Reply To: UFO: A Living Myth of Transformation,” with mythologist Norland Têllez”
I had a thought in reference to your references of Dr. Veronica Goodchild, Carl Jung and The Red Book.
You write: In Psychoid, Psychophysical, P-subtle! Alchemy and a New Worldview by Dr Veronica Goodchild, she describes a psychic realm that lies in between psyche and matter accessible by the imagination, the vehicle used by Jung in his experiments with the unconscious resulting in Red Book and which was used by the alchemists in their opus.
I have noticed that even some of the “ufology clubs,” are also leaning more towards the subtle and in-between in regards to descriptions of “encounters.”
What Jung references as the “realm of subtle bodies,” has gained a new evolution in the mythology of ufology.
The term “thrown around,” is “inter-dimensionals.” Well of course I’m sure it probably stirred up debates even within “ufology clubs.” But this “take,” is more open to seeing the phenomena whether UFO or ET as an “in between realm.”
The only place where this perception becomes more concrete probably is the perception of “Visitors,” or “Visitation.”
So even though something could be perceived as in-between and even transparent…there is still a definition of What the experience Is.
And I wonder if you had heard of “Noetic Science?” It seems to go right along with what you write about “individuation,” creating the “subtle body,” according to Jung.
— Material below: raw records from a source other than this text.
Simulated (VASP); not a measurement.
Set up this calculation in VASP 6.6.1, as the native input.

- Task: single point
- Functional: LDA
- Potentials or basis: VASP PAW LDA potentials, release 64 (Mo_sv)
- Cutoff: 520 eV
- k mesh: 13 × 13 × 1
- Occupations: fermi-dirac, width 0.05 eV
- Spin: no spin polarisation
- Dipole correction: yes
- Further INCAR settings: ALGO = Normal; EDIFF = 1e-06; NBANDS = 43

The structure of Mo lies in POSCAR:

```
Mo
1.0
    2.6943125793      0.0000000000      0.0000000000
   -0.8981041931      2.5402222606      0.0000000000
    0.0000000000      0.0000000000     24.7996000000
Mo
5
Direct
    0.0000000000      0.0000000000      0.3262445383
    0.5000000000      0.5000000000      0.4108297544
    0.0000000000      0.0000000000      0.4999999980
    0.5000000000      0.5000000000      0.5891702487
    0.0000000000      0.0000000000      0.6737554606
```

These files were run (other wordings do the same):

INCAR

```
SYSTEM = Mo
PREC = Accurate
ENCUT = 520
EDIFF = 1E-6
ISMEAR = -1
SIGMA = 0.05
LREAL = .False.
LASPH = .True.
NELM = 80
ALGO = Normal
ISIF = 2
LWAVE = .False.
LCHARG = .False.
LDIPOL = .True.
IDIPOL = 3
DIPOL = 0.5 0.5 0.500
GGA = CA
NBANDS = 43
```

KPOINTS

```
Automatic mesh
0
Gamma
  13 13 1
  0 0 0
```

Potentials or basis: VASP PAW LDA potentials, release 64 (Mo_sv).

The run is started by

You write: It’s important to note that Jung himself saw the process of individuation as creating the subtle body, one made of matter and spirit and which overcomes the split between body and psyche. Dr. Goodchild writes “individuation is the creation of this subtle body … here in this life.” This subtle body was “thought to survive physical death, and it would be the body—a kind of psychic body that nevertheless had ‘substance’ and contained your essence, or quintessence … that you would take with you when you sloughed off your earthly form.”
Noetic Science has claimed to measure a weight difference after someone dies, which is unrelated to the the natural occurrences which accompany a person passing. And this difference is related to the “weight of the soul,” or what Jung would call the “subtle body.”
But I suppose measuring insubstantial things would still be considered “concretization,” by Joe Campbell? Heh heh.
Thanks for bringing another angle to this subject!! Robert!